[R] covariance matrix: a erro and simple mixed model question, but id not know answer sorry
Dear list
I need your help: Execuse me for my limited R knowledge.
#example data set
set.seed (134)
lm=c(1:4)
block = c(rep(lm,6))
gen <- c(rep(1, 4), rep(2, 4), rep(3, 4), rep(4, 4),rep(5, 4),rep(6, 4))
X1 = c( rnorm (4, 10, 4), rnorm (4, 12, 6), rnorm (4, 10, 7),rnorm (4, 5, 2),
rnorm (4, 8, 4), rnorm (4,7, 2))
X2 = X1 + rnorm(length(X1), 0,3)
yvar <- c(X1, X2)
X <- c(rep( 1, length(X1)), rep( 2, length(X2))) # dummy x variable
dataf <- data.frame(as.factor(block), as.factor(gen), as.factor(X), yvar )

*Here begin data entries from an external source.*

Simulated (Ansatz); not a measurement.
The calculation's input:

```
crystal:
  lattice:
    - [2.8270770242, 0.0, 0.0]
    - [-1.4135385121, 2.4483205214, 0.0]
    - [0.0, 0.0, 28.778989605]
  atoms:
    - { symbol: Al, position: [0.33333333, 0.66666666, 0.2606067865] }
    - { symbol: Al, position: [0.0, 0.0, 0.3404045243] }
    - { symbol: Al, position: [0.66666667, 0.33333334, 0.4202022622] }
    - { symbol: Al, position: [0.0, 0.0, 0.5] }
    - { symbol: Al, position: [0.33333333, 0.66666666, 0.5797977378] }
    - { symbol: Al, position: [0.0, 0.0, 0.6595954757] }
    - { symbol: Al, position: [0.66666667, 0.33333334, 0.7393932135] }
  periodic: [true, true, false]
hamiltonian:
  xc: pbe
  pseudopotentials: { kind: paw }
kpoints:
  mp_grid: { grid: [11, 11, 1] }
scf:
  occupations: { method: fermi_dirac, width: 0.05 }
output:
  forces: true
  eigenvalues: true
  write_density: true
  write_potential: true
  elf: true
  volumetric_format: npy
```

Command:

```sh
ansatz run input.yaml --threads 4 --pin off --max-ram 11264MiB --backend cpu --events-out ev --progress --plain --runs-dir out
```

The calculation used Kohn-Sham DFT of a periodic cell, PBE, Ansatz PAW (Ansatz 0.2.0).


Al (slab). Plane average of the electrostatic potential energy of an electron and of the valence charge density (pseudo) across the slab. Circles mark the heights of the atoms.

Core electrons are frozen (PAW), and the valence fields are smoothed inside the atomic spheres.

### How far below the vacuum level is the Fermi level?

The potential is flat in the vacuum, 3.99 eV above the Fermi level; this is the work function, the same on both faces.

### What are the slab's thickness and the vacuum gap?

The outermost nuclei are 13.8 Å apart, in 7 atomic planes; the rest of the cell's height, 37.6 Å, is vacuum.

My objective to estimate variance-covariance between two variables X1 and
X2. Means that I need to fit something like unstructure (UN) covariance
structure.
Question 1: I got the following error
require("lme4");
fm1Gen <- lmer(yvar ~ X + gen +(1|block), data= dataf) # Question 1: should
I consider X fixed or random
Error in model.frame.default(data = dataf, formula = yvar ~ X + gen + :
variable lengths differ (found for 'gen')
A tried nlme too.
require(nlme)
fm2Gen <- lme(yvar ~ X + gen, random= ~ 1|block, data= dataf)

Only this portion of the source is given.